Saturday, June 1, 2019

I Finally Installed Arch Linux, Yep

After hours and many tries, I finally got Arch Linux XFCE working.  This time instead of wiping my main drive I used an SSD drive with a SATA USB adapter to my laptop and went to town.  The fixes I had to do were so many I can't remember many of them, like getting the Network Notification in my panel, getting Pulse Audio to work, fixing Locales, adding directories and many more.  This was definitely over my head but in the end, I learned a lot. 

My biggest problem was that when I would search the Arch wiki I would have to search more for a dumbed down explanation.  I finally got to where I could use the Arch wiki.  Another problem was that Pacem and AUR were slow, compared to using Pacman, so I went to the trusty terminal and used Pacman.

I still don't have it the way I would like it, but the font rendering is something that looks like it will take me a few hours to mess with and I just don't want to do that.  If you know what you want, you can probably ease through it with minimal problems, fixing and manipulating it with just your own knowledge and not relying on the community.

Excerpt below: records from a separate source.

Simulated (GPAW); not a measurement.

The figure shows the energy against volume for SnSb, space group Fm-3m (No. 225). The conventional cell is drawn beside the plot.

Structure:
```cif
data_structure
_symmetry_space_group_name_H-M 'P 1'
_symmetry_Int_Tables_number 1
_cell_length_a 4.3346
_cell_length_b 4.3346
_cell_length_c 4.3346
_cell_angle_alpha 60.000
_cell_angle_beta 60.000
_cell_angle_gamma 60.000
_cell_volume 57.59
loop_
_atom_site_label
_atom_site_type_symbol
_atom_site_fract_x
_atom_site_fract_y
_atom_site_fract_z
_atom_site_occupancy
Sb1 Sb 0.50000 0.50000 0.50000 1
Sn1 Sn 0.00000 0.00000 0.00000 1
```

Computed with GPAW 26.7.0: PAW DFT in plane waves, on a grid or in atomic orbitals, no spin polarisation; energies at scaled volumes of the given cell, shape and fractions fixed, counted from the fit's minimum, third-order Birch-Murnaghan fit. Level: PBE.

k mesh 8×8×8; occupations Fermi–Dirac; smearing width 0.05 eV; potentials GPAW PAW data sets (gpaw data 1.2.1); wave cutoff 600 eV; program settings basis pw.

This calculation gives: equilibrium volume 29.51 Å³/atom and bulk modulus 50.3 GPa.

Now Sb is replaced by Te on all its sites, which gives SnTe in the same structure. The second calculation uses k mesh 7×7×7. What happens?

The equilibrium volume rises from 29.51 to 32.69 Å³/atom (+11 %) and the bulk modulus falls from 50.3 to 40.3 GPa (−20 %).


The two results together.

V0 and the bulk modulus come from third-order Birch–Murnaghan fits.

The community is great.  In what I read, you really had to research your problem and let them know what you have done.  If you don't check the wiki, then you are wasting their time.  This is not a complaint from me.  If you don't check the wiki and ask a question it's like inventing the wheel again and you're just wasting their time.  Knowledgeable questions are treated business-like with just straight answers.  Sometimes it will work and sometimes it doesn't.  Just post your backup proof of your problem and then they'll get back to it.   I thought Ubuntu had good web support but Ubuntu does not hold a candle to the Arch wiki.  Then you also have the Stack Exchange and Linux Questions, both good sources for post-install questions.  Then there is GIYF.  Always Google, but never use any of these until you check the Arch wiki.

For years I've always wanted to see if I could install Arch Linux and I did, with the XFCE desktop.  I think the only issue now I don't like the fonts, and like I said earlier I don't want to spend the time researching that.  Plus I do enjoy distro-hopping, which some people don't like to hear and others live to do it in their virtual box.  Just look at YouTube for all the tutorials in all 300 plus distros available.

I like Linus because of the community.  There are a few backed by companies, like Solaris, Red Hat, Canonical, and others including Intel starting to jump in with their cloud system.  The majority of the other 300 are mostly derived from these major players and that means a lot of unpaid volunteer work.  Imagine putting in your 8 hours just to go home and working another few hours so people like me can have a decent computer system.  Now distros like Antergos have quit with rumors of Linux Mint going under.  Both of these were/are volunteer-based distros with a handful of main players behind the scenes and it's hard and sometimes unrewarding work with people not respecting the free hours put into these distros just for our convenience.

So if anybody that is behind the scenes on any distro, thank you for your time!  For me, I'll stick with Manjaro XFCE and maybe do a Manjaro KDE test.